“Multiple Misstatements” About Bitcoin From Ripple Board Member Leads Student To Further Question Her Motives

“Multiple Misstatements” Regarding Bitcoin From Ripple Board Member Susan Athey Leads Student
To Further Question Her Motives

Finding the difference between reality and the lies in any industry should be easy, but that is not always the case. Rumors can fly and the best option is to take questions to the source, which is exactly what a student named Pierre Rochard did on Twitter recently.

In Rochard’s Twitter post, he exposes Susan Athey, who is a board member of Ripple and an economist and professor at Stanford, claiming that she has been promoting false information about Bitcoin as a result of bribery from Ripple. After being blocked on Twitter by Athey, he posted a screenshot to prove her actions against him specifically, adding, “Corrupt academia is in full crisis mode.”


The whole story begins much sooner than that with a student named Conner Brown. Brown provided a screenshot of an email, saying,

“Posted below is an email that I sent to the Stanford GSB after a presentation in one of my classes. My professors refused to talk in person after bringing this to their attention. Over a month later I still have heard no response, other than “we will get back to you on this.”


The email is saved as a Google document, and it begins with addressing a recent presentation that Dr. Athey had been a part of. Brown addresses the professors, claiming she made “multiple misstatements.” Careful not to overstep his boundaries, he said,

“I understand that she is a respected professor at Stanford and that these may have been accidental; however, I also believe that it is in the best interest of our academic environment that we ensure high caliber discussion and peer review.”

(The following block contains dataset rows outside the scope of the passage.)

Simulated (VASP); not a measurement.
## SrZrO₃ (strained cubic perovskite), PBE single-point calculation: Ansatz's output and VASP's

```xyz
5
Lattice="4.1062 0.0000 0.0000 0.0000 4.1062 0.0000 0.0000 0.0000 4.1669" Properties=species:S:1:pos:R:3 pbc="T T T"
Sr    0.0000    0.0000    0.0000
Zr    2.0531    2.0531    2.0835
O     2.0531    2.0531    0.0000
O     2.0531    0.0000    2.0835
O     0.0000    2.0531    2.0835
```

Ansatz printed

He continues, saying that the biggest concerns he had were about Bitcoin, considering that he says her involvement with Ripple could be a conflict of interest. There are five main points of interest that Brown directs the addressees to:

  1. “Conflating mining nodes and full validating nodes on the Bitcoin network and thus claiming that Bitcoin is ‘controlled by a small group of miners in China.’”
  2. “Claiming that Bitcoin accounts are ‘secured economically and not cryptographically.’”
  3. “Claiming that ‘Bitcoin wastes electricity by stealing from rivers to solve useless math problems.’”
  4. “Claiming that Mexican financial institutions are using Ripple technology.”
  5. “Claiming that Ripple does not sell XRP, they only ‘routinely disperse’ the token.”

After elaborating his concerns in all of these areas, he included several other allegations with less detail (like omitting the changing infrastructure of Bitcoin and claiming Bitcoin has a slow transaction speed still).

A major point to consider here is the fact that Professor Athey is also the board of Ripple Labs. Rather than staying silent on these accusations, she posted to Twitter on February 24th, saying,

“I was a guest lecturer in this class with Ripple role disclosed, not the professor; Conner never contacted me or shared this letter with me; his description of my lecture is a caricature, and I disagree with his characterizations of the lecture.”


Following Professor Athey’s claim, Brown responded by asking,

“If you disagree with the content in my letter, could you publicly post the slides from the talk?”


Athey replied with the slides, adding the comment,

“Here are my slides. Unlike what you might think from Conner's post, the lecture and slides are very high level, intuitive, as this was MBA class with no background in blockchain. Just trying to give the big picture as well as some of the challenges.”


Still, even with the slides, there is still a gap in what was written on them and what was spoken at the events. Rochard pointed out in his own post that the presentation looks more like “a Ripple (XRP) infomercial.”


Rochard continues, adding that the liquidity of Bitcoin exceeds XRP. However, these interactions still provide no conclusion as to why Athey insists that Brown is wrong, which is easily the answer that Bitcoin proponents and other crypto fans are waiting for.